The main focus of ANPF is our Fall Festival. We solicit scripts from playwrights around the world. This year we had a cap for the first time: We took the first four hundred that submitted. We have a ton of volunteer readers. Each play is read by several people. Folks get together in small groups and discuss the plays.

Eventually every play is scored and ranked to get to four plays that we feel have real promise. None of the plays have ever been produced. When the playwrights come to Ashland in October, they are working with directors and a team of actors to get the chance to hear their plays out loud.

Some playwrights choose to workshop their plays, meaning that they are: writing new pages, writing new dialogue, playing around with scenes, maybe they’re moving a scene, changing the ending, cutting a scene here or there. The playwright and the director work together; they may want to tear the play apart.

Sometimes the playwright just wants to put the play on its feet with great actors. Hopefully we are helpful in getting the story clear: getting the moments articulated that the playwright isn’t quite sure about.

For 2016, we have the Women’s Invitational. We’ve invited 50 top female playwrights to submit their work. We have a team of readers selecting the plays, and we’ll winnow it down. We are going to bring three plays here in March, the 25th, 26th, and 27th. It will be in the Recital Hall at Southern Oregon University.

We’ll bring in directors and actors, and they’ll work on the plays for a week and put the plays up. The people we’ve invited have all had major productions. The audience will see some high-caliber playwrights.

The idea of gender parity has been a hot-button issue lately. People are aware of it and talking about it. Three quarters of the produced plays have been written by men. We’ve had so many plays coming from a male point of view, it’s time we had plays from a woman’s point of view. Diversity and inclusion is important to me, getting a chance to tell different types of stories.

EH: Do you think the plays will be intrinsically different?

KH: I’m sure the stories they have to tell, and the perspectives that they have, are going to be rich, interesting, intriguing and exciting.

EH: What is it about the medium of theater that some of us find so engaging?

KH: It is an immediate two-way conversation. I actually feel that theater is going to become more important as we progress in the 21st century. Film and TV are one-way communication. People have worked hard to craft a moment: To make it look exactly the way they want; to have the special effects; the explosions; the sounds. It’s fantastic, but it never changes.

Face-to-face interaction is right there in theater. It’s two-way communication. As an audience member, the things you find funny, the things you find sexy, the things you find scary: You are giving me (the actor) all that information in real time. My performance is being changed by this. The performance that I give on Thursday night is going to be completely different than the performance that I give on Friday night, because there is a completely different group of people in the audience, and they’re going to be affected in a completely different way. The art is the same art, but the art changes all of the time.

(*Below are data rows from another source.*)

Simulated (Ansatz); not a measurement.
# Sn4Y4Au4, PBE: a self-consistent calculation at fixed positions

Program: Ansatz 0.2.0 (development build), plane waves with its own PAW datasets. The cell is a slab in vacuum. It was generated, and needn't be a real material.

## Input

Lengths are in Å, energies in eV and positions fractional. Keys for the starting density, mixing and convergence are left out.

There is something so fantastically human about an audience, watching actual people tell a story in real time. Even though technology is so great, and it allows us to do so many things, there’s still a barrier there. We still can’t quite reach through it and touch a person. Here you can. Theater lets you do that.

I feel that we’re on the brink of theater becoming even more important because of that. I think that we need to look at how we let people access it, to make sure that it’s not something that only “rich” people can do, only “cultured” people can do. We’ve got to look at ways that people can access it. But I feel that theater is going to be an important part of the 21st century, because it gives us something that other entertainment mediums can’t.

There are more playwrights out there than ever before who are trying to get their work done, and there is more of an interest in new work. We (at ANPF) are hoping to get to a point where we can be a place where we workshop plays. We are lucky to be in Ashland, with a core group of readers and volunteers who are passionate about theater and love being part of the process of creating new plays.

We are also in a town with a ton of literate theater-goers who are passionate about plays. I think that there’s an audience for people seeing plays that are in process. I would love to see us get to is where we workshop plays in front of a safe and friendly, knowledgeable audience. I feel that’s a real service that we can do. That’s the long term hope. It’s about the process of creating.